Re: [systemd-devel] [PATCH] udev rules: add udev rule to create /dev/ptp_kvm

2017-02-28 Thread Marcelo Tosatti
On Sun, Feb 26, 2017 at 09:52:18PM +0100, Lennart Poettering wrote:
> On Thu, 23.02.17 22:20, Marcelo Tosatti (mtosa...@redhat.com) wrote:
> 
> > 
> > Its necessary to specify the KVM PTP device name in userspace.
> > 
> > In case a network card with PTP device is assigned to the guest,
> > it might be the case that KVM PTP gets /dev/ptp0 instead of /dev/ptp1. 
> > 
> > Fix a device name for the KVM PTP device.
> 
> What's the symlink precisely good for, can you elaborate? 

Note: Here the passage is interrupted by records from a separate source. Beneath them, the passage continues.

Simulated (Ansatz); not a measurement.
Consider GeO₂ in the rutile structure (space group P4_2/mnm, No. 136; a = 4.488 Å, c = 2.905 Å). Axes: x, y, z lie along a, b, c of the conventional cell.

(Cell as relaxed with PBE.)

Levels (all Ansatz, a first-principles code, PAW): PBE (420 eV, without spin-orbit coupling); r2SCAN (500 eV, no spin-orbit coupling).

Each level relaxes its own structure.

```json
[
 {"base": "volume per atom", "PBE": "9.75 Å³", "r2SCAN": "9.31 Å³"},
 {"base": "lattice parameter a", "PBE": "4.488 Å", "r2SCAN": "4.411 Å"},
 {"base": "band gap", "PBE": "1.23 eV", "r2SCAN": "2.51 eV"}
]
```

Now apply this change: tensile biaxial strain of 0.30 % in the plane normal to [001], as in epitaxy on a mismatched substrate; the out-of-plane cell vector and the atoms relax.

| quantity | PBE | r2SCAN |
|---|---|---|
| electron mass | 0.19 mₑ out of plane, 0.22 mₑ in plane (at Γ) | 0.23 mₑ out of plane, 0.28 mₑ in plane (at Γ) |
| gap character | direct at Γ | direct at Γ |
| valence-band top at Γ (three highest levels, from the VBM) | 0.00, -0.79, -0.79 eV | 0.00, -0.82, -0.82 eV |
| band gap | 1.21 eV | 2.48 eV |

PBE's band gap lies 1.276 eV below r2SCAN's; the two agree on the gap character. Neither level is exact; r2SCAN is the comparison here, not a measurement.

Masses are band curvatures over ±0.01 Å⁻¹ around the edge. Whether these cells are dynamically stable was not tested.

You want to configure Chrony to use PTP in the guest to sync with the
host.

You need to add a entry to /etc/chrony.conf pointing to "/dev/ptp0", 
the ptp_kvm device.

However, it might be the case that a PCI assigned device has a PTP
clock, and it can be registered as "/dev/ptp0" and ptp_kvm as
"/dev/ptp1".

> Also, what's the benefit of shipping this upstream? Why not ship that
> rule with kvm?

qemu-kvm package? Sure i can do that, but then all distributions 
have to do the same with their own packages.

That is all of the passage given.